Los Angeles experimental hip hop trio brought their twisted, scary vibes to the swish central London venue
Californian trio clipping. are anything but typical, and their background is almost as unpredictable as their musique concrète-inspired brand of industrial hip hop. But what you can count on is a sensory pummelling at their live shows, and that’s precisely how it panned out at London’s sparkling, hi-spec venue HERE at Outernet, Soho. This review might even need a strobe warning itself.
Defying hip hop conventions throughout their four full-length releases to date, the trio are more akin to industrial noise artists, or the eye-twitching electronica of Aphex Twin, than they are with the majority of rap music coming out of the Golden State. Likely why they share a fanbase with fellow experimental cult phenomenon Death Grips, and said fans were out in full force for this rare London clipping. gig.
As VHS-esque distorted visuals took up the entire back wall of the venue, there was a solitary “London” spoken from the distance, before the trio – consisting of rapper Daveed Diggs, alongside beat technicians William Hutson and Jonathan Snipes – entered the stage to an extended version of ‘Blood of the Fang’. From then on, it was an unrelenting display of atonal electronica and chest-busting breakbeats for nearly 90 minutes, captivating the 2,000-capacity crowd.
“How you feeling? It is ‘Scary Tuesday’…,” Diggs confirmed. Who knows what ‘Scary Tuesday’ is, but they fulfilled their promise of both mesmerising and menacing London all night. Everything about clipping. screams horrorcore; producers Hutson and Snipes collage real-world samples from exclusively non-instrumental sounds, capturing bricks, bottles, bells and metal bashing, before creating beats with it. There’s an eerie, ominous B-movie feel to their tracks, reminiscent of sh*tting yourself playing Silent Hill for the first time or that unshakeable feeling that you’re being stalked after watching a John Carpenter film.

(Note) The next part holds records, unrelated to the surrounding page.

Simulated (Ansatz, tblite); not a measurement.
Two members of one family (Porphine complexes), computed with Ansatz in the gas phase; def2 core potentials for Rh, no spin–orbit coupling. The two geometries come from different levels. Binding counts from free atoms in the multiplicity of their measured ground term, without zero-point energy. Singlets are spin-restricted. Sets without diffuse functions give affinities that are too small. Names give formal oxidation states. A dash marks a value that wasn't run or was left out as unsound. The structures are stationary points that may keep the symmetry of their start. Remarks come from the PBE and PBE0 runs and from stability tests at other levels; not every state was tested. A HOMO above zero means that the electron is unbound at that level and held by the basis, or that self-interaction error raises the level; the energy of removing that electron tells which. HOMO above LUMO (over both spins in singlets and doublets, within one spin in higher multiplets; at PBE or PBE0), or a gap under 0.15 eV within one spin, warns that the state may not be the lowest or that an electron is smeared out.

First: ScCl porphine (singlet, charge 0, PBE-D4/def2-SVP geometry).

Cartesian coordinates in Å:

It’s a dislocating thought – knowing that Diggs played a prominent role in hit Broadway musical Hamilton (for which he won a Tony Award for), considering his graphic, lobe-lashing lyricism focuses almost entirely on neighbourhood gang culture or bloodied bodies that’d give video nasties a run for their money. Rapping about “your dick and your veins and your guts” on the Species-esque ‘Body & Blood’ certainly roused the crowd, however.
With Snipes and Hutson perched behind the deck in the middle, Diggs paraded around as they broke out ‘Check The Lock’ mid-set, one of the trio’s more rhythmic offerings. At times it seems as though Diggs and the producing duo are performing entirely different tracks, before the laidback rapper seamlessly adds his rapid flow to the beat.
The Sub Pop-signed group kept the intensity high throughout the seance-gone-wrong themed ‘Visions Of Bodies Being Burned’ and ‘Shooter’, before the crowd egged them back on for the encore of ‘Nothing Is Safe’. No doubt their opus, the expansive crescendo capped off an evening of punishment. But it was perfect.